Another margin is time. Westchester is busy. It’s easy to get caught up in the number of tasks we just have to do. We run from picking up the kids to karate to shopping. And as we get more harried, we seek convenience, and then we seem to have less time.

So how do we find just a little bit of space? To have a little cash – just enough not to worry; to have enough time to let the mind be fallow and restful? To allow for some focusing? Well, there is changing the entire system. But aside from that?

It might mean taking a quick break; going on a much needed retreat; insisting on a 1/2 hour walk without an ipod. It might mean taking a morning to try something creative. But resist scheduling; give yourself time to cook, to read, to do what gives you joy. It is in those spaces we become human.

It might mean examining more clearly how we spend our lives. Note the use of the word “spend” as if our lives are themselves commodities, that our time is equal to money. Money can be, however, simply a measurement rather than an indicator of moral worth. I have found that when I journal and monitor my spending and eating and my time, I can make choices that are more joyful. I realize how much I have already.

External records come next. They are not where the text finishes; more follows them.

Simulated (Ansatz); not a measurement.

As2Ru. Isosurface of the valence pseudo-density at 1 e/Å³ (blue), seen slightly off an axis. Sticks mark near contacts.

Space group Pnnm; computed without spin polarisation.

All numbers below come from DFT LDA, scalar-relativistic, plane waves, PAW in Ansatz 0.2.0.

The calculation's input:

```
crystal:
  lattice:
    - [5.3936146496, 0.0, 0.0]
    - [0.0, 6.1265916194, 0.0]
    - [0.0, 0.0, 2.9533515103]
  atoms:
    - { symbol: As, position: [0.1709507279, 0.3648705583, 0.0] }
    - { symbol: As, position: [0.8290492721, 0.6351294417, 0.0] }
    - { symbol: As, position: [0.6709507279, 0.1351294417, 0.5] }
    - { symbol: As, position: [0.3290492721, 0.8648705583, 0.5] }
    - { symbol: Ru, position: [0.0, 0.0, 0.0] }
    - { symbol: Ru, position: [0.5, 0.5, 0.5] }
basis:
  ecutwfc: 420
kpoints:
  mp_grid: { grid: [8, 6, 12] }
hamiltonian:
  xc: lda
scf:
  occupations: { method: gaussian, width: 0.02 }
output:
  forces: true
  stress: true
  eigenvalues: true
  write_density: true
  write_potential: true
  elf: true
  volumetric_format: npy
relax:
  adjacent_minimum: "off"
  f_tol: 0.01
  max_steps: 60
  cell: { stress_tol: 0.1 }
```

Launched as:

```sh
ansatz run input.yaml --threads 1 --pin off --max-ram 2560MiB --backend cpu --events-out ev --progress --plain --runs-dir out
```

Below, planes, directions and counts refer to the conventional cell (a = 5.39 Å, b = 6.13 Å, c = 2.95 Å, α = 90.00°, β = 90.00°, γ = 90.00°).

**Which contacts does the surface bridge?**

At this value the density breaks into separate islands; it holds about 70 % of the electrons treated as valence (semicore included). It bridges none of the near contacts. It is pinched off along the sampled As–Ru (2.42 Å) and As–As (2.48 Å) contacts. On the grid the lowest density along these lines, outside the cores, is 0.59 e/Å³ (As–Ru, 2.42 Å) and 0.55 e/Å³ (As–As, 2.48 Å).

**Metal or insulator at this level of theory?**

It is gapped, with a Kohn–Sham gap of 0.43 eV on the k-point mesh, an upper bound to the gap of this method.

It takes building a resistance to conveniences, to rushing, to spending, to restoring a sense of what is lovely and beautiful. It often requires saying “enough” or “no” to another task.

It is alright not to rush, to have space. And the antidote is a healthy amount of gratitude. That’s the reason it is beneficial to give to each other, give to our communities, give to ourselves. Through giving, we find we have more space to move, a greater ability to discern what matters, sloughing off the clutter that drives us crazy. Through collaborating and sharing ourselves, we’ll find it inconvenient, but more rewarding, and a lot less costly.

For if we’re always trying to have more, aren’t we distracted from what we have which has previously given us sustenance and joy?